Then there are private schools, private schools, an awesome option. It is particularly if you’re talking about private Christian schools, and there is a Christian worldview that is informing the way classes are taught, the way teachers are hired, and the way students are selected; it can be an awesome environment for many, many kids. There are negatives to private Christian schools. First of all, private schools don’t remove the risk of interacting with sin and unbelief that I talked about in public schools. The Lambert kids have spent their fair share of time in private schools. And they’ve been introduced to a lot of sin in those private schools, so you don’t remove the risk of exposure to sin because you send your kids to private school. Another negative is it’s really expensive. The expensive private school simply makes it not an economic reality for a lot of families. I’m not talking about people who choose not to afford it because they prioritize other things; I’m talking about there are faithful Christians who legitimately can’t afford a private school education. So that’s a negative.

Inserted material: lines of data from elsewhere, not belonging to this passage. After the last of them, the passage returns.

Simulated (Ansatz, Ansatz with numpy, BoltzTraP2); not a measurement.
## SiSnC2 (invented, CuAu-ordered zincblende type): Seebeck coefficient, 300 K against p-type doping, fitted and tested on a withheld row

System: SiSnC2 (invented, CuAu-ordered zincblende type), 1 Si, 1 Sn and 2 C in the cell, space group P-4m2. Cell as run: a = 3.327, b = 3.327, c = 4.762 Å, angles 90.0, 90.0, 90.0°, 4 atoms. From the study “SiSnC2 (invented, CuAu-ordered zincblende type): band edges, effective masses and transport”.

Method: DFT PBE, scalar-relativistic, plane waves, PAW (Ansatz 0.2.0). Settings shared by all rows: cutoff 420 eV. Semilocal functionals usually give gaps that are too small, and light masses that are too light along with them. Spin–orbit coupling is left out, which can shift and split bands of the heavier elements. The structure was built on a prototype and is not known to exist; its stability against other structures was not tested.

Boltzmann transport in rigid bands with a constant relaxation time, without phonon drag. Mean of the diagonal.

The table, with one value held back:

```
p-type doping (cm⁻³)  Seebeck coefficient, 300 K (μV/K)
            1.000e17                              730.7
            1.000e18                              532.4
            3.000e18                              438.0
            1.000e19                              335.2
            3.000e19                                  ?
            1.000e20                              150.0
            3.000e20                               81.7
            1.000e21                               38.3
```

Then there’s homeschooling. Homeschool is another great option; close, individual instruction is tailor-made to your kid’s nurture in the home. There is a huge benefit to homeschooling, but my goodness, there’s a negative and a positive to everything in life. And there are negatives to homeschooling as well. First of all, any parent who’s honest knows that homeschooling doesn’t eliminate your kid’s exposure to sinful people. Because Christian parents sin too, the kinds of sin that a kid is going to notice in the life of their parents who have given them homeschool instruction, we could pray, hope, trust, and believe will be less and different than, than a kid their age who doesn’t love Jesus, but you’re still going to have to deal with sin. Also, homeschooling is exhausting. It also can be expensive in its own way. A lot of parents feel the limitation regarding their expertise. We’ve done some homeschooling in our family, and one of the things I have found out as a grown man in my 40s talking to my kids who are in middle and high school is there’s a lot of stuff I forgot. There’s a lot of stuff; I never knew that well. And so they’re just negatives and positives to everything in life. I want to let you know honestly that in the Lambert family, public school, private school, and homeschool, we’ve done all three of those. I was brought up exclusively from kindergarten through the 12th grade in public school, my wife was exclusively in private schools growing up, and our kids have done both private schools and homeschooling depending on the season of life that we were in. So I feel like I’ve got some exposure, just as a member of my family, to all three of them.
What Does the Bible Say?
The question I’m asking is, what’s the faithful option for parents? Well, let me answer that question by drawing your attention to a text of Scripture. Deuteronomy, 6:6-7, a famous passage of Scripture, where Moses says, “Here these words that I command you today, they shall be on your heart, you shall teach them diligently to your children and shall talk of them when you sit in your house. And when you walk by the way, and when you lie down, and when you rise.” There are other passages in the Bible, of course, that we could talk about. But that is a classic passage that weighs heavily on the mind of every Christian who wants to honor the Lord in their responsibilities to their children. This passage tells us very quickly, tells us very clearly, that there is a responsibility to teach children the truth of God. That responsibility is the parent’s responsibility. Parents can bring in help as they fulfill this responsibility. We can contract with other people, we can bring people into our homes, and we can send our kids to other schools, but we can never transfer that responsibility. There’s no tuition check that we can write. There’s no certification that any teacher can receive that makes them the person who’s in charge of that burden to instruct children that in a way that trumps the parent. What God is telling us here, he’s actually in this passage, and in no passage is he prescribing how this burden is to be discharged. He is simply saying that it must be discharged. So the biblical burden is to bring your kids up in the fear and instruction of the Lord, to quote a different passage, Ephesians 6.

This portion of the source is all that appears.